I'm a bit late to the party but done some experiements with the flames on the border.
The datasets provided by other users seem to be consistent with a number of 152 flames. But no one knows in which order or direction you have to read them.
So what I did is the hard way: I wrote a little script, which tries every possible combination you can read the flames in.
The dataset I used is:
outer_top_left_to_right = "001101100111001101"
outer_right_top_to_bottom = "001111000101"
outer_bottom_right_to_left = "0011111011010001"
outer_left_bottom_to_top = "01101101"
inner_top_left_to_right = "0110110110100010110110110011"
inner_right_top_to_bottom = "110111110110110111110010"
inner_bottom_right_to_left = "100011100010110111110111110111110"
inner_left_bottom_to_top = "0111001101101"
Of course I tried them forwards and backwards, so I don't miss the right combination.

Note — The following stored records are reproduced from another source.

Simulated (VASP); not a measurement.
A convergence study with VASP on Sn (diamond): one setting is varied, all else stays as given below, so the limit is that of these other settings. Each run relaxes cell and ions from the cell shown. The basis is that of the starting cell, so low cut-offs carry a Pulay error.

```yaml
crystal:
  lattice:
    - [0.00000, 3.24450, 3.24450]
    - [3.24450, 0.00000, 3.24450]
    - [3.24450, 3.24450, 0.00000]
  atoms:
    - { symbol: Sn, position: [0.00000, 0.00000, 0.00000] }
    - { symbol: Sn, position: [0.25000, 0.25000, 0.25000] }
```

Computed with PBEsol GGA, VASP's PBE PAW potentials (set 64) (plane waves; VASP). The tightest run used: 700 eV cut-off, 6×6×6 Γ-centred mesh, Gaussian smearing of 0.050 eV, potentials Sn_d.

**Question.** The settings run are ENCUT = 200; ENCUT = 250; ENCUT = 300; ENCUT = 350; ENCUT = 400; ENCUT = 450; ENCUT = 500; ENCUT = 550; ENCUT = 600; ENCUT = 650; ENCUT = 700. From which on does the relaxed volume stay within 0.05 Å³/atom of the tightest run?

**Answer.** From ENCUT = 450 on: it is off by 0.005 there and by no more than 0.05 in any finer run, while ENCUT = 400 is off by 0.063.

What I did than, is use the binary strings (152 bit long each) and parse them to ASCII. So I got lots of strings (around 200 MB as a txt file with 10339728 lines)
Example:
m>Ñ}÷Ú8ž*}·Þm¢ÛYÍ–Î
m>Ñ}÷Ú8ž*}·Þm¢Û[:Îl
m>Ñ}÷Ú8ž*}·Ý³¬æÌÛE¶
m>Ñ}÷Ú8ž*}·Ý³³mÚÎl
m>Ñ}÷Ú8ž-³¬æÌÛE¶O¶û
m>Ñ}÷Ú8ž-³¬æÄûo¼ÛE¶
m>Ñ}÷Ú8ž-³³mÚÎlO¶û
m>Ñ}÷Ú8ž-³³mÙ>ÛîÎl
m>Ñ}÷Ú8ž-³“í¾ìæÌÛE¶
m>Ñ}÷Ú8ž-³“í¾ómÚÎl
m>Ñ}÷Ú8æÚ-µœØx©ößvÎ
m>Ñ}÷Ú8æÚ-µœØx¶ÎO¶û
m>Ñ}÷Ú8æÚ-µœØŸmöx¶Î
m>Ñ}÷Ú8æÚ-µœØŸm÷lãÅ
m>Ñ}÷Ú8æÚ-µœÙlãÅO¶û
m>Ñ}÷Ú8æÚ-µœÙläûo³Å
As expected, there are a lot of non printable characters in there, so I stripped all of them and took a look at my file.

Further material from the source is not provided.